Strong red lentil export demand, coupled with weather concerns in India & Turkey, are leading to talk of more acres of the pulse crop getting planted across the Canadian Prairies this year. Another factor to keep in mind though is that India’s population can be fairly price sensitive & will substitute pulse crops for other options it they get too expensive. While I doubt estimates of 3 million acres of JUST red lentils will be realized, it’s certain acres will be higher than years past, especially with margins fairly tight this year amongst most crops. That in mind, there’s more interest (and R&D investment) building in Western Canada for corn and soybeans. Simply put, versus planting just 2 or 3 crops, your market risk is spread over more options when there is more variety in your crop rotation (that’s usually a good thing for agronomy purposes too).
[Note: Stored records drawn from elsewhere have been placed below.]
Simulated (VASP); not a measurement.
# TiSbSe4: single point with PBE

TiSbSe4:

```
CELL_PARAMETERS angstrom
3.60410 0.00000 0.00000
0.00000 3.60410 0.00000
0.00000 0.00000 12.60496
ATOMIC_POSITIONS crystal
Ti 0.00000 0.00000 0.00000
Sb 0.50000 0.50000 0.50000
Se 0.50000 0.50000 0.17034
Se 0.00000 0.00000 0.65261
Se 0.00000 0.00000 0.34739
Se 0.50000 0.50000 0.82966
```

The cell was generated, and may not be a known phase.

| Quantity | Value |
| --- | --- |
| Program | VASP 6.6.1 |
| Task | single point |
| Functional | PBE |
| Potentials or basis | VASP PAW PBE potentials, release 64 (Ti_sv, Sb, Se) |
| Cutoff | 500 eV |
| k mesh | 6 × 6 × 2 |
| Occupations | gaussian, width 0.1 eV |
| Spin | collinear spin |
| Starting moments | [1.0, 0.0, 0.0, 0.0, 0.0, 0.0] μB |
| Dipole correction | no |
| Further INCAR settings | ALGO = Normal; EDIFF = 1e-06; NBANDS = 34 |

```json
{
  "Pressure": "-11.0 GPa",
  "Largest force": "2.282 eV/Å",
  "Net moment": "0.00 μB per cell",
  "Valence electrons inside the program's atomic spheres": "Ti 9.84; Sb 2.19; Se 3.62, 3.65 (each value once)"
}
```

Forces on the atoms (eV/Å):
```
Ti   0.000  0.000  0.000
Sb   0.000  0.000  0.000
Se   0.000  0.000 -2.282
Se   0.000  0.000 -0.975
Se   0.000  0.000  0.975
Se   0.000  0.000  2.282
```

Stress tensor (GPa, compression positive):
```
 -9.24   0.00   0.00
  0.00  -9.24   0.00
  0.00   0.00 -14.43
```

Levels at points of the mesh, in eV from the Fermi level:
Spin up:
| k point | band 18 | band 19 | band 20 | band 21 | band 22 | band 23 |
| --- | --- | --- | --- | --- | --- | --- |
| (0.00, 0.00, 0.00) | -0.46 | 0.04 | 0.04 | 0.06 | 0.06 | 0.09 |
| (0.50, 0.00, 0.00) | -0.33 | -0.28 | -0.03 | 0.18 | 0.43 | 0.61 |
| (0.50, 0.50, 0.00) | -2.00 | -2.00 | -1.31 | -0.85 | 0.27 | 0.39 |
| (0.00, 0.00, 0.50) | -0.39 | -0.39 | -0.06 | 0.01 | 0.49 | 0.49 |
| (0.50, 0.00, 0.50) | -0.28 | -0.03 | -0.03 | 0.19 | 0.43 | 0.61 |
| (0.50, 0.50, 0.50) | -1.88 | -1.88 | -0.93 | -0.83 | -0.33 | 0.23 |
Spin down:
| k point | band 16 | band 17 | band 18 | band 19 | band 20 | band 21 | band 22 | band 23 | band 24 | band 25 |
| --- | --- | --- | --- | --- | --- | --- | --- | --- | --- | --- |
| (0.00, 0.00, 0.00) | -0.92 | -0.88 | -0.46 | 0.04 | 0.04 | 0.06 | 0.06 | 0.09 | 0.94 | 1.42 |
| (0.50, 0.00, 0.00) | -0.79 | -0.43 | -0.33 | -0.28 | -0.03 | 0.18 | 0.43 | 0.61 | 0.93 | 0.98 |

On Monday, March 31st, the USDA will release its much-anticipated Stocks And Acreage report, which some regard as the most important report of the year as it contains old crop, new crop, quarterly inventories, and acreage data (holy information overload!). The Reuters average US acreage estimates are for 92.75 million acres of corn (-2.75% from the 95.365 million acres last year) with March 1st stocks estimated to be 7.1 billion bushels (+31.5% from the 5.4 billion bushels at the same time a year ago). As for soybeans, the average market estimate is for 81.075 million acres (+6% from 76.533 million last year) while available supply as of March 1st is seen at 989 million bushels (-1% from the 998 million bushels available a year ago on March 1, 2013). Finally, for wheat, expectations are for 56.28 million acres, up slightly from the 56.156 million acres last year but, more specifically, durum acres are seen increasing 22% year-over-year to 1.794 million acres.
The Canadian Wheat Board recently announced that they’re building a brand new elevator just west of Portage la Prairie, MB in Bloom. The facility, expected to be completed and accepting grain by harvest 2015 will have about 34,000 tonnes of storage capacity and a 130-railcar loop track (serviced by CN Railway) with a loading capacity of up to 60,000 bushels an hour. This move adds to the CWB’s recent acquisition of a few other facilities including Mission Terminal in Thunder Bay & another elevator in Trois-Rivieres, QC. In my opinion, this a welcome move for the industry as the CWB continues to diversify the landscape as they head down the road of being fully privatized. Simply put, the CWB is moving their chess pieces to diversify their procurement strategy. On the flipside, what are you doing with your chess pieces to diversify your marketing strategy?
And finally, the Canadian federal government announced Bill C-30 (Fair Rail for Grain Farmers Act) to put some more pressure on the railroads to improve their service. Included in the bill are requirements for the railroads to move 500,000 tonnes a week through August 3rd, 2014, inter-switching distances increased to 160 kilometres (one railroad picks up cars for another) which expands this option to 150 elevators from the current 14, and the Canada Grain Commission now being able to regulate compensation for farmers if delivery dates aren’t honoured in a grain company contract. According to the CGC, more than halfway through the 2013/14 marketing year, total producer cars being ordered are “basically double last year” and that the number processed is 80 per cent higher. It’s clear that producer cars are one way to diversify a marketing strategy.